Feedback
Feedback has become the supposed panacea for change, particularly in organisations: appraisal interviews, 360-degree feedbacks, audits, assessment centres, employee surveys etc. This is understandable, because this sort of formalised and one-sided feedback is easy to organise, and the results can be presented in an organisation-friendly way. As long as the recipients of the feedback also have the inner freedom to accept this feedback (guiding process openness!), this is also effective: “Oh, I had no idea how much the employees fear me! I will have to do something about that!” Therefore, someone now acts upon something which, until this point in time, he was unaware of. The blind spot becomes smaller.

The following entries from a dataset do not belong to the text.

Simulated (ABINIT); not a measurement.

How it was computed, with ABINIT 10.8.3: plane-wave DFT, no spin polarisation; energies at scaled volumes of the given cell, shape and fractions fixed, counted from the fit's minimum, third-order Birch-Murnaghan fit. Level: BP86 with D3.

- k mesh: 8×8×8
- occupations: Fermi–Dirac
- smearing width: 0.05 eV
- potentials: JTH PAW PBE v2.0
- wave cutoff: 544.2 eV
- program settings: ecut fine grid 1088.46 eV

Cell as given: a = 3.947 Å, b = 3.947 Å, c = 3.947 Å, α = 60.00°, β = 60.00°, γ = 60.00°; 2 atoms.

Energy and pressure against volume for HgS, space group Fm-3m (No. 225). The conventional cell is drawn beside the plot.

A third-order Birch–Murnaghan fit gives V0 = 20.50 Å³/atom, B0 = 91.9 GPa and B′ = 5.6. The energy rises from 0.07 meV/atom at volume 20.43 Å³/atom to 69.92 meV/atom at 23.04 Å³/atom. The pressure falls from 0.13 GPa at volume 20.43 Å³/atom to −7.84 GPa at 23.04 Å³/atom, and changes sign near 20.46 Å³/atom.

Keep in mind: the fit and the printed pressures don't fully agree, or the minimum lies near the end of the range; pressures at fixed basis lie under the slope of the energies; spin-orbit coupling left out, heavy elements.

However, this step, and this is what matters to us here, is not sufficient. The feedback must also ‘be able to’ be processed on the level of self-perception, self-expression, acceptance and understanding. Otherwise, the often-observed situation is that the recipient hears the feedback again and again, just like all the times before, and yet knows that with the best will in the world he will not be able to bring about a change in behaviour. Unconscious and powerful forces ensure that the indicated behaviour will be maintained, because it has important (unconscious) functions (such as: The employees’ fear protects the manager from having his inferiority complex exposed). As long as this is not consciously revealed, decoded, experienced and accepted, there is usually little chance that something will change as a result of feedback alone. Therefore, it requires a comprehensive approach, such as in this metatheoretical concept, so that the client can become aware of where he, himself, is putting ‘a brake’ on change.